Big Problem Created: How can the Spurs defend KD?
With no Kawhi Leonard, the Spurs look even more overmatched than you might imagine in trying to cover Kevin Durant.
Gregg Popovich went with a small lineup to start out Game 1, hoping a swarming ability with quickness would find some defensive sparks against the Warriors. That strategy failed miserably. San Antonio flanked LaMarcus Aldridge with Dejounte Murray, Patty Mills, Danny Green, and Kyle Anderson to begin the game. That meant the Warriors kept finding situations in which a small guard was begging for mercy against the 6-foot-11 Durant.
The results looked a lot like this throughout the first quarter.
By the end of the game, Durant finished with an easy 24 points on 9-of-17 shooting to go with eight rebounds and seven assists. Popovich met post game questions with snark and sarcastic future strategies like having Danny Green grow 4-5 inches to match Durant’s height and length. The reality is the Spurs may just have to play Rudy Gay, Kyle Anderson, and Green on the floor at all times when Durant is out there. They need whatever length they have to cover these switches the Warriors keep forcing.
At the same time, they have to keep enough speed on the court to chase Klay Thompson around. Leaving Andre Iguodala and Draymond Green mildly open for shots will have to be the concession. Whatever they do though, they can’t afford to have Mills or Murray or Bryn Forbes stuck on KD, waiting for a life raft to come save them.

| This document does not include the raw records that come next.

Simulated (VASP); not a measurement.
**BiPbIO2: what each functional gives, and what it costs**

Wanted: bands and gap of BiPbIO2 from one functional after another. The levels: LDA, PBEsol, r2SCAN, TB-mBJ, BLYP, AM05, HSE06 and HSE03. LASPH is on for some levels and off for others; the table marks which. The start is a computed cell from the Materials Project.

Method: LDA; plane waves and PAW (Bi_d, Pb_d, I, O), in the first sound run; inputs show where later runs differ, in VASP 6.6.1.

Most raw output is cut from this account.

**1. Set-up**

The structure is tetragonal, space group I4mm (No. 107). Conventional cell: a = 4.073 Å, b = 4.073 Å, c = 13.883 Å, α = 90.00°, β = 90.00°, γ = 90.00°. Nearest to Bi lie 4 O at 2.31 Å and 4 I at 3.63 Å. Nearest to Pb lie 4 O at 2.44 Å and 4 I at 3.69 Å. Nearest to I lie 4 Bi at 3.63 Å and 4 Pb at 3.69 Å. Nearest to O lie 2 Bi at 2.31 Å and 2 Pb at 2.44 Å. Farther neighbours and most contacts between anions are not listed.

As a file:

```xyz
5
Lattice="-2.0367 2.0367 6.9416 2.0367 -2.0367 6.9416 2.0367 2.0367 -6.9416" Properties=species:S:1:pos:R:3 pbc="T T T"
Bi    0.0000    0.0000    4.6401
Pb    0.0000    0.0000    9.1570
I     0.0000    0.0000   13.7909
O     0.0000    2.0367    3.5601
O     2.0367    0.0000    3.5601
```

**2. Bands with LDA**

Or Kawhi could magically reappear.
Big Laugh For Everyone: Robert Covington’s travel
A lot of times, I’ll see or retweet a highlight on Twitter. Invariably, someone will chime in that the play was a travel violation that went uncalled. These tweeters with this response are almost always wrong. The gather step, the pro hop, the Euro step, and many other perfectly legal footstep procedures are often ignored or misunderstood by casual basketball fans. That leads to a lot of fans not understanding the rules for what should be called a travel. This confusion has led to plenty of highlights getting dismissed instead of celebrated.
With all that said, not all perceived travels are incorrect assumptions. One of the most egregious travels in NBA history happened in the first quarter. On a hectic fast break toward the end of the quarter, Robert Covington received a pass on the right wing and had a defender closing on him. Instead of a side-step dribble to free himself up for the 3-point shot, Covington just did the side-step. No dribble. Just the side-step. And the crazy thing is it wasn’t called for a travel.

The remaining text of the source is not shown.